In response to:
Historical Justice and the Cold War from the July 10, 1969 issue
To the Editors:
I don’t quite understand Professor Morgenthau’s conclusion [NYR, July 10] that “historic truth, tempered by charity and understanding, may emerge from the dialectic of opposite extremes.”
The official version makes Russia the prime cause for the beginnings of the Cold War, Professor Kolko’s version reverses the terms. The two antithetical extremes will merge and the final synthesis will satisfy everybody. But I don’t see any place where the blood and bones of the victims of the Cold War will fit into this marvelous dialectical scheme. I can’t see what synthesis will reconcile the rape of Czechoslovakia and the rape of Greece.
If we must have a synthesis I would like to quote Professor Noam Chomsky in this respect: After decades of anti-Communist indoctrination, it is difficult to achieve a perspective that makes possible a serious evaluation of the extent to which Bolshevism and Western Liberalism have been united in their opposition to popular revolution.
Ball State University
Hans J Morgenthau replies:
Mr. Sotiropoulos misunderstands my position. It never occurred to me that “The two antithetical extremes will merge and the final synthesis will satisfy everybody.” The two extremes will remain as the expressions of two different perspectives from which historic reality is perceived. But each will now be aware of the other’s legitimate existence. It is this awareness that increases our understanding of history.

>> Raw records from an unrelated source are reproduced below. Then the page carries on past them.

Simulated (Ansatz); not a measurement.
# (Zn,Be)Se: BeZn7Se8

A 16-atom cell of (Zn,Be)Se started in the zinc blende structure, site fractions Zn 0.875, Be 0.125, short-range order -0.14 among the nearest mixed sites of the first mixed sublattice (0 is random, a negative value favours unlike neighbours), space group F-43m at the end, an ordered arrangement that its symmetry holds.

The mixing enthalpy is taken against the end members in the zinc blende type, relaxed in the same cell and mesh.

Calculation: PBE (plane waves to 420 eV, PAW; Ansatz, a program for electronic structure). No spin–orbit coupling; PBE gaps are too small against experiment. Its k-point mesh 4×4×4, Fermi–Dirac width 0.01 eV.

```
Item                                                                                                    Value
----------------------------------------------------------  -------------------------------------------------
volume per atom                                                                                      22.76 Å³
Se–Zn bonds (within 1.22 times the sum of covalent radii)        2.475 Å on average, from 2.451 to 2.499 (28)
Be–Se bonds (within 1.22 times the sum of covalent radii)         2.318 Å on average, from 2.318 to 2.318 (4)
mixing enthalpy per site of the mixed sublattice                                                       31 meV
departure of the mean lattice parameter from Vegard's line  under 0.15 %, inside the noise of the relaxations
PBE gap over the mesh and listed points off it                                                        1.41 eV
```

Bolshevism and Western liberalism have been united in their opposition to popular revolution only temporarily and for entirely different reasons. For the West, that opposition has always been a matter of ideological principle. For Stalin, it was a temporary expedient resorted to towards the end of the Second World War in order not to upset the applecart of the alliance which Stalin saw threatened by the West, making a separate peace with the Axis and withholding economic aid from the Soviet Union once the war was over. As soon as the international situation removed these reasons for restraint, Stalin used again the Communist parties throughout the world in the most pragmatic fashion in support of the national interests of Russia, encouraging and supporting revolution here and making elsewhere deals with governments suppressing their Communist parties.
There is no opportunity for a synthesis here either; for we are here in the presence of policies that are different in their essential qualities even though they may coincide sometimes in their immediate moves.